Skip to content

iRPE Multihead Self-Attention

torchmil.nn.attention.iRPEMultiheadSelfAttention

Bases: Module

Multihead Self-Attention with image Relative Position Encoding (iRPE), as described in Rethinking and Improving Relative Position Encoding for Vision Transformer.

The iRPE implementation is based on the official codebase.

__init__(in_dim, out_dim=None, att_dim=512, n_heads=4, dropout=0.0, learn_weights=True, rpe_ratio=1.9, rpe_method='product', rpe_mode='contextual', rpe_shared_head=True, rpe_skip=1, rpe_on='k')

Parameters:

  • in_dim (int) –

    Input dimension.

  • att_dim (int, default: 512 ) –

    Attention dimension. Must be divisible by n_heads.

  • out_dim (int, default: None ) –

    Output dimension. If None, out_dim = in_dim.

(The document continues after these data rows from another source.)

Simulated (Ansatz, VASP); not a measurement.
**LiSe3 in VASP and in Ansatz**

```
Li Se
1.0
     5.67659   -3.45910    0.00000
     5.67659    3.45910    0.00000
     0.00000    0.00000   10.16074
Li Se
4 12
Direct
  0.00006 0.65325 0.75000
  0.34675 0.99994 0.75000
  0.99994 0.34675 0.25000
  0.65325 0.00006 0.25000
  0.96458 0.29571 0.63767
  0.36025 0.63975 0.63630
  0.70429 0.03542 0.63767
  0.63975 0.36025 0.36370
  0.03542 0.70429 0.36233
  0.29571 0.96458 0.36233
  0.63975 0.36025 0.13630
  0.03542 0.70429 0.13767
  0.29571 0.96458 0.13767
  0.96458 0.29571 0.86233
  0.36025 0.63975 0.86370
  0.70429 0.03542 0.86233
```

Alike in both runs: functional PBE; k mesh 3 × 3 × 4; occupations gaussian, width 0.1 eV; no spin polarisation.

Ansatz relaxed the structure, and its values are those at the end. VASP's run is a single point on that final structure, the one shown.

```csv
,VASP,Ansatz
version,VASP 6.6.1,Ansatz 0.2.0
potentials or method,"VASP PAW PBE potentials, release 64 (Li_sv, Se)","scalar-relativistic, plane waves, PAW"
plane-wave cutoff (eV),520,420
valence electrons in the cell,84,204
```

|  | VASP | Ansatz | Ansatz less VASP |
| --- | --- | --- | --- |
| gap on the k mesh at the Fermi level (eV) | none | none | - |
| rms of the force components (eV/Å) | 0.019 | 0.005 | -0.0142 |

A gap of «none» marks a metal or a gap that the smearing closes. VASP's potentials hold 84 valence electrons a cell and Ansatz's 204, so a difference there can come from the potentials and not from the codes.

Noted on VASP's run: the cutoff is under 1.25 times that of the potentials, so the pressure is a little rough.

  • n_heads (int, default: 4 ) –

    Number of heads.

  • dropout (float, default: 0.0 ) –

    Dropout rate.

  • learn_weights (bool, default: True ) –

    If True, learn the weights for query, key, and value. If False, q, k, and v are the same as the input, and therefore in_dim must be divisible by n_heads.

  • rpe_ratio (float, default: 1.9 ) –

    Relative position encoding ratio.

  • rpe_method (str, default: 'product' ) –

    Relative position encoding method. Possible values: ['euc', 'quant', 'cross', 'product']

  • rpe_mode (str, default: 'contextual' ) –

    Relative position encoding mode. Possible values: [None, 'bias', 'contextual']

  • rpe_shared_head (bool, default: True ) –

    Whether to share weights across heads.

  • rpe_skip (int, default: 1 ) –

    Relative position encoding skip. Possible values: [0, 1].

  • rpe_on (str, default: 'k' ) –

    Where to apply relative positional encoding. Possible values: ['q', 'k', 'v', 'qk', 'kv', 'qkv'].

Note. When 'v' is in rpe_on, rpe_mode must be 'contextual'.

forward(x, mask=None, return_att=False, height=None, width=None)

Forward pass.

Parameters:

  • x (Tensor) –

    Input tensor of shape (batch_size, seq_len, in_dim).

  • mask (Tensor, default: None ) –

    Mask tensor of shape (batch_size, seq_len).

  • height (int, default: None ) –

    Height of the input sequence. If None, height = floor(sqrt(seq_len)).

  • width (int, default: None ) –

    Width of the input sequence. If None, width = floor(sqrt(seq_len)).

Returns:

  • y ( Tensor ) –

    Output tensor of shape (batch_size, seq_len, att_dim).